|Burke Library at Union Theological Seminary|
At a Glance
This collection is arranged in one series organized in rough chronological order.
Scope and Contents
This collection contains papers, meeting minutes, articles, reports, and other publications collected or created by Bates regarding missions in 20th century China, most of which are connected to the research project on which he was working after his retirement (and which remained incomplete at the time of his death). The publication in folder 7 was an attempt to collect his notes and drafts from this project. The Hunan 湖南 Synod of the Church of Christ in China is well represented in the collection, as is Bates' experience in Nanjing 南京 in the late 1930s, dealing with the Japanese occupation. This collection also contains some provenance information and signature cards.

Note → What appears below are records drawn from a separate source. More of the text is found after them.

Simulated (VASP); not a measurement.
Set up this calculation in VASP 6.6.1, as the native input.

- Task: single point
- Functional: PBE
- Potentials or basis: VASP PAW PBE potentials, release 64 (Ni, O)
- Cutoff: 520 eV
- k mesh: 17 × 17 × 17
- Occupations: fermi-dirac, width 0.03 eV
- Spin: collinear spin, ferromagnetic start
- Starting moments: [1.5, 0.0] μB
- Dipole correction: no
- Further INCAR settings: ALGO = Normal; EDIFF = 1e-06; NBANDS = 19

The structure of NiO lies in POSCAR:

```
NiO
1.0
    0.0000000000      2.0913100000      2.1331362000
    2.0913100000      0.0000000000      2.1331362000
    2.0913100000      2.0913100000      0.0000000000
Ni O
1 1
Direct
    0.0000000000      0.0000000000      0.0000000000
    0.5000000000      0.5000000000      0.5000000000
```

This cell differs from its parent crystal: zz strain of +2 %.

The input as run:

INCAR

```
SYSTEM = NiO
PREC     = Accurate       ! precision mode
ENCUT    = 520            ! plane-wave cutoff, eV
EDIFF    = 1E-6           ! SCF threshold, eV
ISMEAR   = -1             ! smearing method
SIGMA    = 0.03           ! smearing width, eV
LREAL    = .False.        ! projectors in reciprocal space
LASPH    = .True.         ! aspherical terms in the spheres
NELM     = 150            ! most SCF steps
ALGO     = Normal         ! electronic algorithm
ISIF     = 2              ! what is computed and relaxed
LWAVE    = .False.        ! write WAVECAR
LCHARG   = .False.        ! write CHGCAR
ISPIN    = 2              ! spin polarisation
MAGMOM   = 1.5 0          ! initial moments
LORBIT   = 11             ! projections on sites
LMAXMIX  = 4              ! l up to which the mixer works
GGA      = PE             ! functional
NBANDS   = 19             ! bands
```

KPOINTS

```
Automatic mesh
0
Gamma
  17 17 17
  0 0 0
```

Missionary Research Library Archives: MRL6, China
Using the Collection
Burke Library at Union Theological Seminary
Conditions Governing Access
This collection is open for research.
Conditions Governing Use
Some material in this collection may be protected by copyright and other rights. Information concerning copyright, fair use, and reproduction requests can be consulted at Columbia's Copyright Advisory Office.
Item description, MRL6: Miner Searle Bates papers, 1927-1984, box #, folder #, The Burke Library at Union Theological Seminary, Columbia University in the City of New York.
MRL 6: National Christian Council of China records, 1919-1950, The Burke Library at Union Theological Seminary, Columbia University in the City of New York.
Miner Searle Bates Papers (RG 10), Special Collections, Yale Divinity School Library.
Immediate Source of Acquisition
These records were donated to the Burke Library in 1979 by Mell Williams, while the publication in folder 7 was donated by the China Program Director of the NCCC USA in 1984.
About the Finding Aid / Processing Information
Columbia University Libraries, Burke Library at Union Theological Seminary
Metal clips and staples were removed from materials and folded items were flattened. Materials were placed in new acid-free folders and boxes. Acidic items were separated from one another by interleaving with acid-free paper as needed. The finding aid was created by Gregory Adam Scott in 2010, reviewed and updated with unprocessed material by Brigette C. Kamsler in 2014 with the support of the Henry Luce Foundation, and edited by Leah Edelman in 2020.
2020-08-17 PDF converted to EAD and description updated by Leah Edelman.
History / Biographical Note
Biographical / Historical
Miner Searle Bates was born on May 28, 1897 in Newark, Ohio, and was the son of Miner Lee Bates, a Disciples of Christ minister who later became president of Hiram College. M.S. Bates received a Rhodes scholarship to study at Oxford University, where he earned his A.B. and M.A. degrees. When the United States entered World War I, he volunteered with the YMCA and served in Mesopotamia. In 1920 he was commissioned by the United Christian Missionary Society to teach history at the University of Nanking in China. He married Lilliath Robbins, a teacher at Ginling College, in 1923, and received a Ph.D. in Chinese history from Yale University in 1935. At some point he began to use the Chinese name Bei Deshi 貝德士.
Bates was one of the key figures in the International Committee for the Nanking Safety Zone, which sought to protect Chinese from the Japanese soldiers who invaded and occupied the capital city in late 1937. He was appointed Vice President of Nanking University in January 1938 in order to enhance his standing with the Japanese and help his efforts to protect the Chinese. Bates remained in the city from 1937 to 1941, and after the war was summoned as a witness to the Tokyo War Crimes trials.
Bates was active in many missionary organizations, including the International Missionary Council, the China Council of Higher Education, the Nanking International Relief Committee, and the executive committee of the National Christian Council of China. From 1950 to 1965, Bates was Professor of Missions at Union Theological Seminary, New York, and after his retirement worked on a research project devoted to the history of Protestant missions in twentieth-century China. He died in 1978 in New York City.